2003年8月28日 木曜日 • 7 分で読めます

It is a painful, unforgettable experience.

You walk into the restaurant hungry and anxious. Will it still be open? You are greeted inhospitably and informed, somewhat curtly, that the kitchen closed five minutes ago. Feeling even more disconsolate and hungry, you are forced to walk back out past tables of customers happily finishing their meal.

This kind of experience, I believe, will become less and less common as restaurateurs are forced to accept that the rules which have governed their profession for the past 200 years no longer apply.

Larousse Gastronomique, the indispensable guide to understanding good food, defines restaurants as 'establishments where meals are served between set hours, either from a fixed menu or à la carte'.

Restaurants came into being to restore (restaurer) lost strength to their exhausted travelling customers through serving highly flavoured soups and whilst they lost this original function many years ago they have discovered others. Now they face a more critical challenge to their raison d'être, one which may involve the demise of restaurants as we have come to know them.

The key phrase and the cause of their potential demise, I believe, is 'between set hours', a formula that even in the best of times is not a financially exciting proposition.

Restaurants conventionally open for lunch between 1200-1400 and for dinner between 1900-2300 seven days a week, although most open for only five or six. Translating that into the language of most commercial operations this means that the sales team – the restaurant and the waiting staff – are generating revenue for a maximum 42 hours a week although probably this is closer to 35/40, less than a quarter of the 168 hours in a week.

Supporting this is a much heavier cost structure. Restaurant kitchens usually operate from 0800-2400, 16 hours a day, 112 hours in a seven-day week. This ratio of a cost of labour to sales basis of 3:1 goes some way to explaining the prices restaurants must charge to survive but it also highlights why restaurants face an uncertain financial future – the maxim of successful manufacturing, of making your assets sweat, cannot be effectively applied.

Restaurateurs have responded by creating hybrids: restaurants with bars attached generate higher spend at lower cost and are busier earlier in the evening and later at night; there may be a café or a shop attached allowing the kitchen's output to be consumed over a longer period during the day and enjoyed off the premises; restaurant kitchens become venues for cookery schools and, increasingly, there are former independent restaurants within hotels as two separate sets of management seek both synergy – whereby guests are attracted to an hotel because of its well known chef – and cost savings whereby the formerly independent kitchen brigade now cook breakfast when traditionally they were closed.

This transformation, underway for the past decade, has been given extra impetus recently by the changes in how we want to eat and the anomaly top restaurateurs face in meeting the demand they have created – do they open for less time simultaneously reducing sales or bite the bullet, open much longer and hope that the business will materialise?
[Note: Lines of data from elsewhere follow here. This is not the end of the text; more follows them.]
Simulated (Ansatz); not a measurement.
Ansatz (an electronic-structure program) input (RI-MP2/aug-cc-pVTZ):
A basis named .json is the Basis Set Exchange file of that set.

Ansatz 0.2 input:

Drew Harri epitomises the international face of the modern restaurateur. A New Zealander who came to Paris and worked under one of England's great exports, Steven Spurrier at Caves de la Madeleine, Harri opened Cosi, an informal self-service restaurant in the sixth arrondissement which bakes its own bread into which you put any of a variety of fillings. The philosophy is simple, Harri explains. 'Take something artisanal, put it on a large scale and keep the spirit.'

Harri pinpoints the dilemma for restaurateurs. 'Firstly, no one seems to have any time. Secondly, when you as the restaurateur do provide the space you also have to provide a much more flexible offer, customers want to eat anything or nothing at any time. What is happening today in Paris is similar to what prompted Georges Bardawil to revolutionise eating out in Paris in the 1980s when he opened the L'Ecluse wine bars. He saw that Parisians could no longer afford their own valet de chambre so he offered them the same kind of luxury, plates of foie gras, but cut into small slices. Now a restaurateur has to give his customer time, space and choice.'

This is taking place against a wave of rising costs. Whilst the original strictures of France's 35-hour week are being loosened there is no doubt that their application to a profession that barely respects regular hours has had significant repercussions, even if they have admittedly been less serious than those in the health service. To meet this new cost base restaurateurs simply close for the less profitable services as a brief trawl through any French guide will reveal. For these reasons Alain Ducasse's three-star Michelin restaurant in the Plaza Athenée Hotel in Paris is open for only five dinners and two lunches a week.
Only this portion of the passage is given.